Sunday, September 16, 2007

Sermon: Feast of St. Cyprian of Carthage

16 Sept 2007 at Salem Lutheran Church, Gretna, LA
Text: Matt 6:24-34

In the name of + Jesus. Amen.

When people say “Don’t worry,” they are usually offering gentle words of comfort. In today’s Gospel, our Lord’s injunction not to worry does indeed bring us comfort – but there’s more to it than that.

“No one can serve two masters…” He says, “You cannot serve both God and Mammon. Therefore I say to you, do not worry…” Notice how our Blessed Lord links worry to idolatry. If you put your faith in money instead of the True God, you will fret and wring your hands – especially about such things as where the food, clothing, healthcare, and housing will come from. And our Lord tells us such worrying is useless. He scolds us for our “little faith.” Worry is sin, and when we worry, we have transferred our faith to a false god that is doomed to fail. He pounds us with the law, but then comforts us. He gives us beautiful examples from nature and assures us that the Father cares even for blades of grass – and that He will do much more for us.
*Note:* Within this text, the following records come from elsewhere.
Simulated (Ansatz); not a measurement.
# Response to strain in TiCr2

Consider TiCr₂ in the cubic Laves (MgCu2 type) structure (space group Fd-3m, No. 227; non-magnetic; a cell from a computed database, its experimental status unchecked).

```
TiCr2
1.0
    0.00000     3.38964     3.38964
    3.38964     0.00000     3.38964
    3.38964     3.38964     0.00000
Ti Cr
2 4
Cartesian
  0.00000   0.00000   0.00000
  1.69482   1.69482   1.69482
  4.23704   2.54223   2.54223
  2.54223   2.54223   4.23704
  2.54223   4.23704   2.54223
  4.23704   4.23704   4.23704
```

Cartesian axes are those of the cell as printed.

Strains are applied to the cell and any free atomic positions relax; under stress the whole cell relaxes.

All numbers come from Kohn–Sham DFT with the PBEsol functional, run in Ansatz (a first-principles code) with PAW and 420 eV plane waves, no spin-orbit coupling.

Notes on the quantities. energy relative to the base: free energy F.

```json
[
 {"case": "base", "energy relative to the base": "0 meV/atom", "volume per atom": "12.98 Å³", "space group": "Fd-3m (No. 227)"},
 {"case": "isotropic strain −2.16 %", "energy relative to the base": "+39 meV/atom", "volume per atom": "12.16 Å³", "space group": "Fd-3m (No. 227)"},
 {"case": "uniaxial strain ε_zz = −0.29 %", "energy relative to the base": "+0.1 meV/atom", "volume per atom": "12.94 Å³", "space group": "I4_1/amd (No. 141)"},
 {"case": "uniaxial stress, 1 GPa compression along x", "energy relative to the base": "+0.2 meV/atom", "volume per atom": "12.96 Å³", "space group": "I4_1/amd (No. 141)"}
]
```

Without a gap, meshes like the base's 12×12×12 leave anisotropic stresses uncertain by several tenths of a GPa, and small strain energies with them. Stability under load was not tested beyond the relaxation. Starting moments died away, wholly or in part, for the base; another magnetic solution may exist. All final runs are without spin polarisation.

Of course, these are tough times. Money is an issue for just about everyone. There are many unanswered questions about our future. And for Christians, these are especially trying times. We live in a culture that is increasing hostile to God’s Word and even to common decency. We fret about whether or not our church will survive – and our synod’s panic has even translated to pressure to swap our traditions, hymns, and liturgy for elements of the godless popular culture, all out of worry that we are not “reaching the youth.” Such worries about the future have resulted in division and infighting about what we should do. Unity is hard to come by, whether in the Church or the secular world.

Cyprian of Carthage also lived in trying times for Christians. He was a wealthy pagan who converted to Christianity in the year 246 AD. He gave away his money and said goodbye to his former god Mammon. He was ordained a deacon and then a priest the next year, and by 249 found himself reluctantly the Bishop of Carthage in Northern Africa. The very next year, the Roman Emperor began killing Christians.

Trying times indeed.

Cyprian governed his church in exile for a time – for which he took a lot of flack. Eventually, Bishop Cyprian was arrested and told he had been condemned to death. The sentence was to be carried out immediately. If anyone had good cause for worry, it was the Bishop of Carthage on September 14, 258 AD. Cyprian responded with two Latin words: “Deo gratias” – which translated is: “Thanks be to God!” He calmly removed his vestments, paid the executioner, and confidently allowed his head to be removed from his body with a sword.

For the holy bishop knew our Lord’s words: “Seek first the kingdom of God and His righteousness, and all these things shall be added to you.”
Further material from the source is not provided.